It is well established that FRE 1006 is an exception to the best evidence rule. See U.S. v. Weaver, 281 F.3d 228, 232 (C.A.D.C. 2002). The purpose of FRE 1006 is "to allow the use of summaries when the volume of documents being summarized is so large as to make their use impracticable or impossible; summaries may also prove more meaningful to the judge and jury." U.S. v. Johnson, 594 F.2d 1253, 1255 (9th Cir. 1979). The burden is on the proffering party to show that the summary is admissible. Amarel v. Connell, 102 F.3d 1494, 1516 (9th Cir. 1996). FRE 1006 should not be used as a back-door vehicle for introduction of evidence which is otherwise inadmissable. Peat, Inc. v. Vangaurd Research, Inc., 378 F. 3d, 1154, 1160 (11th Cir. 2004); see also U.S. v. Scales, 594 F. 2d 558, 562 (6th Cir. 1979) (holding that under FRE 1006, the summary or chart must be accurate, authentic, and properly introduced before it may be admitted into evidence). Summary of purely testimonial evidence is, strictly speaking, not within the purview of FRE 1006; the purpose of the summary is to aid the fact-finder in its examination of evidence already admitted. See U.S. v. Winn, 948 F. 2d 145, 158, n. 6 (5th Cir. 1991); see also U.S. v. Grajales-Montoya, 117 F.3d 356, 361 (8th Cir. 1997) (finding that Rule 1006 does not allow for the admission of a summary that restates and distills other properly admitted exhibits; "such a summary is a written argument").

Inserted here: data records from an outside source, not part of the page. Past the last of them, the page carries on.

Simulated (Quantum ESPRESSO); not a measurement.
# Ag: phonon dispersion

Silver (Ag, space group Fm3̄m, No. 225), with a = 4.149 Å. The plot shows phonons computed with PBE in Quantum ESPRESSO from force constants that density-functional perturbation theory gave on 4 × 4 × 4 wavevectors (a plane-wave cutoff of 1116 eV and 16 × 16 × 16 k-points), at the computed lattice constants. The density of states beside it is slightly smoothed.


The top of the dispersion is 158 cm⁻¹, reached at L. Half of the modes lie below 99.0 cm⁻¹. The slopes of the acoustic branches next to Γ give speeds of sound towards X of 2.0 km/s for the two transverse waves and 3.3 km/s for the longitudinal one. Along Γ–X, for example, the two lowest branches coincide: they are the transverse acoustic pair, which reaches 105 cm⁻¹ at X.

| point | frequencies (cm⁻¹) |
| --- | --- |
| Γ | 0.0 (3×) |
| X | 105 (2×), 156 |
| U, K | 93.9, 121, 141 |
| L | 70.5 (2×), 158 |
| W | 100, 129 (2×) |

In this case, Ms. Coleman has not met her burden of showing why her FRE 1006 submission should be admissible. She states that the evidence supporting her responsive brief is voluminous and cannot conveniently be examined in court. (Dkt. #247 at 1). Thus, she indicates that she has "prepared and [submitted] for the Court's use the attached summary pursuant to [FRE] 1006." ( Id. at 1-2). However, the majority of the summary is based on declaration testimony which Ms. Coleman characterizes into an argument. For example, the summary includes statements such as "[d]efendant knew or should have known of the multiple complaints from [plaintiffs] and others about racial discrimination, racial bias, and racial harassment in defendant's workplace from as early as 2002 when race discrimination complaints were made directly against Bernie Noe, Head of School." ( Id. at 14). The summary also states that "[d]efendant did not intend to address racial bias, discrimination or harassment." ( Id. at 44). Additionally, the summary states, "[f]rom as early as 2002, Directors knew that faculty imposed discipline disparately depending upon race." ( Id. at 48). These statements are not the type of objective summary of the evidence which is contemplated by FRE 1006. Rather, the summary is argumentative in nature and should normally appear in the body of a brief. As Winn indicates, a summary of testimony evidence is not within the purview of FRE 1006. Consequently, the Court grants Lakeside's Motion to Strike, and Ms. Coleman's FRE 1006 submission shall be stricken. Ms. Coleman is ultimately not prejudiced by the Court's ruling in this regard, because she has submitted the underlying evidence which her summary is based upon, and the Court has reviewed this evidence in analyzing the instant motion.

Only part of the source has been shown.